Parameters: top_k (int) – If specified, only the top k names will be returned. Returns: The list of sorted features unless feature names are unavailable, feature indexes otherwise. Return type: list[list[int or str]] or list[list[list[int or str]]]
-
get_ranked_local_values
(top_k=None)¶ Get local feature importance sorted from highest to lowest.
For documentation regarding order of classes in the classification case, please see the docstring for local_importance_values.
Parameters: top_k (int) – If specified, only the top k values will be returned. Returns: The list of sorted values. Return type: list[list[float]] or list[list[list[float]]]
-
get_raw_explanation
(feature_maps, raw_feature_names=None, eval_data=None)¶ Get raw explanation using input feature maps.
Parameters: - feature_maps (list of numpy arrays or sparse matrices where each array entry (raw_index, generated_index) is the weight for each raw, generated feature pair. The other entries are set to zero. For a sequence of transformations [t1, t2, .., tn] generating generated features from raw features, the list of feature maps correspond to the raw to generated maps in the same order as t1, t2, etc. If the overall raw to generated feature map from t1 to tn is available, then just that feature map in a single element list can be passed) – list of feature maps from raw to generated feature
- raw_feature_names ([str]) – list of raw feature names
- eval_data (np.ndarray or pd.DataFrame) – Evaluation data.
Returns: raw explanation
Return type:
-
get_raw_feature_importances
(raw_to_output_maps)¶ Get local raw feature importance.
For documentation regarding order of classes in the classification case, please see the docstring for local_importance_values.
Parameters: raw_to_output_maps (list[numpy.array]) – A list of feature maps from raw to generated feature. Returns: Raw feature importance. Return type: list[list] or list[list[list]]
-
is_local_sparse
¶ Determines whether the local importance values are sparse.
Returns: True if the local importance values are sparse. Return type: bool
-
local_importance_values
¶ Get the feature importance values in original order.
Returns: For a model with a single output such as regression, this returns a list of feature importance values for each data point. For models with vector outputs this function returns a list of such lists, one for each output. The dimension of this matrix is (# examples x # features) or (# classes x # examples x # features). In the classification case, the order of classes is the order of the numeric indices that the classifier outputs. For example, if your target values are [2, 2, 0, 1, 2, 1, 0], where 0 is “dog”, 1 is “cat”, and 2 is “fish”, the first 2d matrix of importance values will be for “dog”, the second will be for “cat”, and the last will be for “fish”. If you choose to pass in a classes array to the explainer, the names should be passed in using this same order.
Return type: list[list[float]] or list[list[list[float]]] or scipy.sparse.csr_matrix or list[scipy.sparse.csr_matrix]
-
num_examples
¶ Get the number of examples on the explanation.

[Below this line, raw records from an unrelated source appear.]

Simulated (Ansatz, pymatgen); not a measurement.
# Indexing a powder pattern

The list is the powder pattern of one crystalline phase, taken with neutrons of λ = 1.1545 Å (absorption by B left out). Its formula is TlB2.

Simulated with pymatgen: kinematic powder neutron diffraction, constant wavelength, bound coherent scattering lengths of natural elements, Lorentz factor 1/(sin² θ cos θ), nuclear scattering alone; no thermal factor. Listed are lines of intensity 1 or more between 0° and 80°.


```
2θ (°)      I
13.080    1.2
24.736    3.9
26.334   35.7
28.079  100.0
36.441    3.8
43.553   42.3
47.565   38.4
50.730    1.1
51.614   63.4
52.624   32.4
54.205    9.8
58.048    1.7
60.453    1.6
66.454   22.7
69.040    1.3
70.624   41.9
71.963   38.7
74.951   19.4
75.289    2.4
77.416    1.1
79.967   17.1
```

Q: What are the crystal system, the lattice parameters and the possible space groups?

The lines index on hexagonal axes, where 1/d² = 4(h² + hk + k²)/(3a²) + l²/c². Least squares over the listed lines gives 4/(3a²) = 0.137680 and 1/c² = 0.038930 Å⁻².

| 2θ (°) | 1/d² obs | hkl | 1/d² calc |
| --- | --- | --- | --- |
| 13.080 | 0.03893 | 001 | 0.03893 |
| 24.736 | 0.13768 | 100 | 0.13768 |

Returns: The number of examples on the explanation. Return type: int
-
selector
¶ Get the local selector.
Returns: The selector as a pandas dataframe of records. Return type: pd.DataFrame
-
-
class
interpret_community.explanation.explanation.
PerClassMixin
(per_class_values=None, per_class_rank=None, ranked_per_class_names=None, ranked_per_class_values=None, **kwargs)¶ Bases:
interpret_community.explanation.explanation.ClassesMixin
The explanation mixin for per class aggregated information.
This mixin is added for the classification scenario for global explanations. The per class importance values are group averages of local importance values across different classes.
Parameters: - per_class_values (numpy.array) – The feature importance values for each class in the order of the original features.
- per_class_importance_rank (numpy.array) – The feature indexes for each class sorted by importance.
- ranked_per_class_names (list[str]) – The feature names for each class sorted by importance.
- ranked_per_class_values (numpy.array) – The feature importance values sorted by importance.
-
get_ranked_per_class_names
(top_k=None)¶ Get feature names sorted by per class feature importance values, highest to lowest.
For documentation regarding order of classes, please see the docstring for per_class_values.
Parameters: top_k (int) – If specified, only the top k names will be returned. Returns: The list of sorted features unless feature names are unavailable, feature indexes otherwise. Return type: list[list[str]] or list[list[int]]
-
get_ranked_per_class_values
(top_k=None)¶ Get per class feature importance sorted from highest to lowest.
For documentation regarding order of classes, please see the docstring for per_class_values.
Parameters: top_k (int) – If specified, only the top k values will be returned. Returns: The list of sorted values. Return type: list[list[float]]
-
per_class_rank
¶ Get the per class importance rank or indexes.
For example, if original features are [f0, f1, f2, f3] and in per class importance order they are [[f2, f3, f0, f1], [f0, f2, f3, f1]], per_class_rank would be [[2, 3, 0, 1], [0, 2, 3, 1]].
For documentation regarding order of classes, please see the docstring for per_class_values.
Returns: The per class indexes that would sort per_class_values. Return type: list
-
per_class_values
¶ Get the per class importance values.
Values will be in their original order, the same as features, unless top_k was passed into upload_model_explanation or download_model_explanation. In those cases, returns the most important k values in highest to lowest importance order.
The order of classes in the output is the order of the numeric indices that the classifier outputs. For example, if your target values are [2, 2, 0, 1, 2, 1, 0], where 0 is “dog”, 1 is “cat”, and 2 is “fish”, the first 2d matrix of importance values will be for “dog”, the second will be for “cat”, and the last will be for “fish”. If you choose to pass in a classes array to the explainer, the names should be passed in using this same order.
Returns: The model level per class feature importance values in original feature order. Return type: list
-
interpret_community.explanation.explanation.
load_explanation
(path)¶
-
interpret_community.explanation.explanation.
save_explanation
(explanation, path, exist_ok=False)¶ Serialize the explanation.
Parameters: - explanation (Explanation) – The Explanation to be serialized.
- path (str) – The path to the directory in which the explanation will be saved. By default, must be a new directory to avoid overwriting any previous explanations. Set exist_ok to True to overrule this behavior.
- exist_ok (bool) – If False (default), the path provided by the user must not already exist and will be created by this function. If True, a prexisting path may be passed. Any preexisting files whose names match those of the files that make up the explanation will be overwritten.
Returns: JSON-formatted explanation data.
Return type: